Why we need professional amateurs in citizenship

After the emergence of ‘citizen scientists’ and ‘citizen journalists’, what we need now are ‘citizen citizens‘, argues Eric Liu:

Excerpt:

“The work of democratic life — solving shared problems, shaping plans, pushing for change, making grievances heard — has become ever more professionalized over the last generation. Money has gained outsize and self-compounding power in elections. A welter of lobbyists, regulators, consultants, bankrollers, wonks-for-hire, and “smart-ALECs” has crowded amateurs out of the daily work of self-government at every level. Bodies like the library board are the exception.

What we need today are more citizen citizens. Both the left and the right are coming to see this. It is the thread that connects the anti-elite 99 percent movement with the anti-elite Tea Party. It also animates an emerging web of civic-minded techies who want to “hack” citizenship and government.
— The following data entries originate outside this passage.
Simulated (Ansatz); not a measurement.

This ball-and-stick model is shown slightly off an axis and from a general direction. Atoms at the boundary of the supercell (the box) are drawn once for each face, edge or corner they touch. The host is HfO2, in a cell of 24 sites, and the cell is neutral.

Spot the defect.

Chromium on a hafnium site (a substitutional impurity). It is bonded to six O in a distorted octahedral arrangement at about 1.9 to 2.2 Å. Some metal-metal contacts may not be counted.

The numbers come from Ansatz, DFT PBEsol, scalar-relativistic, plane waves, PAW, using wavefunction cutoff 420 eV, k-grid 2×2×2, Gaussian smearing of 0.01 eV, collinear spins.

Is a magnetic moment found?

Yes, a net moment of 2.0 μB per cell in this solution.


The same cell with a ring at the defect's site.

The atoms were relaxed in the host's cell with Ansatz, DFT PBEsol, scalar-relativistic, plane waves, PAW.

Why is government in America so hack-worthy now? There is a giant literature on how interest groups have captured our politics, with touchstones texts by Mancur Olson, Jonathan Rauch, and Francis Fukuyama. The message of these studies is depressingly simple: democratic institutions tend toward what Rauch calls “demosclerosis” — encrustation by a million little constituencies who clog the arteries of government and make it impossible for the state to move or adapt.

This tendency operates in an accelerating feedback loop. When self-government is dominated by professionals representing various interests, a vicious cycle of citizen detachment ensues. Regular people come to treat civic problems as something outside themselves, something done to them, rather than something they have a hand in making and could have a hand in unmaking. They anticipate that engagement is futile, and their prediction fulfills itself.

So how do we replace this vicious cycle with a virtuous one? What does it take to revive a spirit of citizenship as something undertaken by amateurs and volunteers with a stake in their own lives? There are four forces to activate, and they cut across the usual left-right lines.

First, we have to develop what filmmaker Annie Leonard calls our “citizen muscle.” As Americans we have hugely overdeveloped consumer muscles and atrophied citizen muscles. When we are consumers first, our elected leaders sell us exactly what we want: lower taxes, more spending, special rules for every subgroup.

Having a citizen muscle means thinking about the future and not just immediate gratification. It means asking what helps the community thrive, not just oneself. It means observing social change like a naturalist, and responding to it like a gardener. It means learning and teaching a curriculum of power — in schools, and in settings for all ages — so that we can practice power, even as amateurs.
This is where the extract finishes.